Must (Past Obligation Interrogative) "Must you have eaten all the food?" [closed]
Is the question "Must you have eaten all the food" correct when used in the past obligatory sense?
The best examples I can find are quite ambiguous.
"Must He have been less than perfectly kind to one of His creatures? I do not think it can reasonably be argued that in such a case God must have wronged one of His creatures." -Kopelman, L.M. and Moskop, J.C.; Ethics and Mental Retardation, 1984 [pg. 130]
If you change the question to read as follows it seems to share a similar intent:
"Did He have to be less than perfectly kind to one of His creatures? I do not think it can reasonably be argued that in such a case God must have wronged one of His creatures."
I am looking for solid references or consensus as to why "much" can't be used in the past deontic sense.
Solution 1:
Must is a modal auxiliary verb, and like all such, has many restrictions and irregularities.
For one thing, must can't be used to refer to past deontic (obligation) senses. At all.
For another, must with a human subject and active predicate is usually interpreted as deontic.
-
He must be there tomorrow.
(= he is obliged to be there tomorrow;
≠ he is almost certain to be there tomorrow) - *He must be there yesterday.

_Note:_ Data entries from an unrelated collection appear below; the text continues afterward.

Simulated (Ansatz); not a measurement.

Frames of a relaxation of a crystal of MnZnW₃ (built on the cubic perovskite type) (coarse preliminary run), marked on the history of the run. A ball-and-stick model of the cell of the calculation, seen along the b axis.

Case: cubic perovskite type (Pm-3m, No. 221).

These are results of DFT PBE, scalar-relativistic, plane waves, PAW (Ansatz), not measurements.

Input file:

Must have is always epistemic (logical conclusion), rather than deontic.
-
He must have been there yesterday.
(= he was almost certainly there yesterday;
≠ he was obliged to be there yesterday)
If you need to refer to a past obligation, you use the modal paraphrase have to;
it has a past tense, an infinitive, and a participle, where must doesn't,
so it can swing either way in the past or the present.
He has to be there tomorrow.
(= he is almost certain to be there tomorrow;
= he is obliged to be there tomorrow)He had to be there yesterday.